This is the data strategy. I’ve seen organizations approach data management with basically zero strategy. Often, they don’t even think about handling data points until they have stood up a new process or product then have a shocked face when told they need to wait two more months to even get the answer to if the process is working or not. Going back to our house analogy, they bought the house without looking at it. Now they are shocked that the toilets are missing, and it needs some renovation work to even be habitable. Now you have to explain to exasperate partner that the house was a great investment despite the work. The sewage plant next door is actually a good thing because the smell will deter potential burglaries.
As far as I can tell, what is happening is these individuals make choices and establish their ideas without ever thinking about a few key questions.
1. What is success for this project?
Some leaders today seem to be convinced that success is just making something happen aka productivity theater. They were asked to roll out a new campaign or a new project and never consider what the value is. In many cases, this is the result of a poor C-Suite who have anxiety anytime something isn’t “happening”. Sometimes this is just a manager or director who wants to pad out their yearly review accomplishments.
As an analyst, this is a struggle because without the hypothesis (aka metric of success) built out before the product you may find yourself cobbling together data points to insinuate the desired metric. Additionally, there’s a tendency of leadership to change their actual measure of success once they have already invested their time, energy, and reputation on a project. They have a vested interest in the “success” metric being something successful. The “I’ll know it when I see it” phrase is a very clear indicator that you have this kind of stakeholder.
One personal experience of this was working on a report to understand if new processes were improving the business. Sounds simple until you ask, so what does that mean? Are we wanting this to be done faster, with less errors, they are just done on time, it is generating more money, it is more efficient? Now this got even more sticky as the team was not sure what their primary purpose was to begin with. Was it to bring in more profit, generate less issues, who knew… they sure didn’t. To be fair, their leadership’s leadership didn’t really know what their purpose was either. They had a specific task, but no one could answer what doing their task well even meant.
I come into meetings asking what key metrics we need to be able to show only to be met with a response of “all of them.” No, no this can’t be real. But yes, it is very real. After a grueling several months, the metrics are built. There are pages and pages to the report but no coherent story. Does this table explain this chart? Not at all, it only makes the whole situation muddier as any questions to why X metric was so bad was then references to how Y metric explains it away.
Honestly, it was brilliant if it didn’t cost me so many sleepless nights to just create.
Additionally, the report required multiple data sources that all needed to be managed with many conflicting entries that needed to be reconciled. The calculations made generating it take hours and often “tweaked” right before sending them out because, “well I don’t think that should really count towards our numbers,” but last week it was fine because we were in the green zone.
2. How will this key information be stored, maintained, and protected?
The other part of this situation is the importance of managing the data that should inform these success metrics. In practical applications, just the way the data is stored can affect the effort needed to extract what’s needed. There may be extra steps needed to extract data from an application. Maybe there are limitations on what can even be obtained that need to be accounted for in the process of development.
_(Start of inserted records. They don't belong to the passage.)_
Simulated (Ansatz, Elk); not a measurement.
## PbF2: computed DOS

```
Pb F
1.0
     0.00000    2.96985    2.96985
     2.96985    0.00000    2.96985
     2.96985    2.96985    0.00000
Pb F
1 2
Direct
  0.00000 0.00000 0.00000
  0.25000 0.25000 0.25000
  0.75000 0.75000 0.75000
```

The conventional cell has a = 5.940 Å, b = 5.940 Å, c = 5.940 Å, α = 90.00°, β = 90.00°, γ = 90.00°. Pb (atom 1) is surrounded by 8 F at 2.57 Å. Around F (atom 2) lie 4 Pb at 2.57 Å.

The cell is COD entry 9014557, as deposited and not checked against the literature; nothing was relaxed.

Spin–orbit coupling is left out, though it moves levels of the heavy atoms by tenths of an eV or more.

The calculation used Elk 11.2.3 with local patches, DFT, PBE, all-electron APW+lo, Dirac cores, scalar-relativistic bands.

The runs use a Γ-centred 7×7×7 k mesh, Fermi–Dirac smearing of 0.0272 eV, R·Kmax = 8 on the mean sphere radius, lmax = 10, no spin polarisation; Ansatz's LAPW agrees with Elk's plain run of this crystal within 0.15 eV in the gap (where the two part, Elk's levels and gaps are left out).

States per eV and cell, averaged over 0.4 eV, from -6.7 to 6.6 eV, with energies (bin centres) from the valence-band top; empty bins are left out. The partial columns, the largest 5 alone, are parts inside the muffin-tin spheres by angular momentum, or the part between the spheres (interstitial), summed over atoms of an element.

An example of this is salesforce reporting. The general reports have a limitation of so many records being displayed at once or only a certain number of calculations can be created with a single report. These limitations need to be communicated with stakeholders. If they cannot tolerate the limitations, then time, effort, and resources need to be taken to find a solution to those limitations. It’s a very simple calculation that I have seen stakeholders react to like I just tried to force them to learn linear programming.
Now, there are many simple and low-cost methods to solve these problems, but they generally create bigger problems down the line as they are unsustainable and time-consuming. Going back to our salesforce example. I have in my career asked to solve the record limitation by manually downloading a csv file every day to a specific folder. I was expected to do this in perpetuity. It would be a task I would pass on to those who would come after me like some golden pocket watch that made it through the war.
I did a cost estimate of the time it took for me to do the whole process, and it cost the company about $25 dollars a day for me to just download a file, look at it, and move it to the right place which roughly equates to $6,250 a year.
This leader chose that solution as opposed to any other such as:
1. Just deal in aggregates as no one was doing anything with the record level data they requested.
2. Limit the process to once a week instead of daily even though from the usage metrics alone, I could see they were only accessing the report right before the big senior leadership meeting.
Backing up a bit, we also have to consider maintaining the data and ensuring the accuracy. So again, in this salesforce example (same person and place actually), they wanted to track a specific response in a certain field that was entered into salesforce. This would have been simple, except they continually changed this field’s picklist. Repeatedly. Imagine nailing Jello to the wall but the house is also on fire and therefore the Jello is also melting.
I would pull the report daily, update the report and review and then report back that the frequency of the key response was in decline. YAY! Everyone cheers and the teams celebrate. Two months later I noticed that all the responses are in decline, which triggers the QA process. This isn’t normal. I wandered into the report builder and toy with the filters only to find that new responses have been added and the key response we were tracking was just ever so slightly reworded. I completely redo the report and find that, actually, our key response metric is increasing and dramatically so!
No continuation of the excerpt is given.